Characterization of the directed landscape from the KPZ fixed point

TL;DR

This paper characterizes the directed landscape as the unique coupling of the KPZ fixed point with specific properties, unifying key objects in the KPZ universality class and providing a framework for convergence proofs across various models.

Contribution

It establishes the uniqueness of the directed landscape based on natural properties and introduces a general framework for proving convergence to it from the KPZ fixed point.

Findings

Proves the directed landscape is the unique coupling with certain properties.

Develops a framework for convergence to the directed landscape.

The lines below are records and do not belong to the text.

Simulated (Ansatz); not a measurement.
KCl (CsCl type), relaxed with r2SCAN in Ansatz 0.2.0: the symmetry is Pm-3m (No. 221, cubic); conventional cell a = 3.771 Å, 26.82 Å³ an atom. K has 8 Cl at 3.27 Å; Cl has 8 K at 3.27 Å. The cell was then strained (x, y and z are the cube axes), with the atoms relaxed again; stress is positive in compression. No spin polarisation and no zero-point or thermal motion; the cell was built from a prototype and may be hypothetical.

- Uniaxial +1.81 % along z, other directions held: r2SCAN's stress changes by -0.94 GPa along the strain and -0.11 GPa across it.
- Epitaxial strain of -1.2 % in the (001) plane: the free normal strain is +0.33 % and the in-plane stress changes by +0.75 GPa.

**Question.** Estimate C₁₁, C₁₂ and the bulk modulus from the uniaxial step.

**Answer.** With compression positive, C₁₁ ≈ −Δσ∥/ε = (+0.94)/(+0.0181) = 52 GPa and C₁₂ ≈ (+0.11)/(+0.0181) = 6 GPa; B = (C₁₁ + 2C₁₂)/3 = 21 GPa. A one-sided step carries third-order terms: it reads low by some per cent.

Applies the framework to multiple models, including ASEP, TASEP, and non-integrable processes.

Abstract

We show that the directed landscape is the unique coupling of the KPZ fixed point from all initial conditions satisfying three natural properties: independent increments, monotonicity, and shift commutativity. Equivalently, we show that the directed landscape is the unique directed metric on $\mathbb R^2$ with independent increments and KPZ fixed point marginals. This unifies the two central objects in the KPZ universality class. Our main theorem also provides a general framework for proving convergence to the directed landscape given convergence to the KPZ fixed point. We apply this framework to prove landscape convergence in a range of models: exotic couplings of ASEP and TASEP, the random walk and Brownian web distances, and a class of non-integrable asymmetric exclusion processes with the basic coupling that perturb off of TASEP (this final class requires random initial data). All of our convergence theorems are new except for colored TASEP, where we provide a short alternative proof.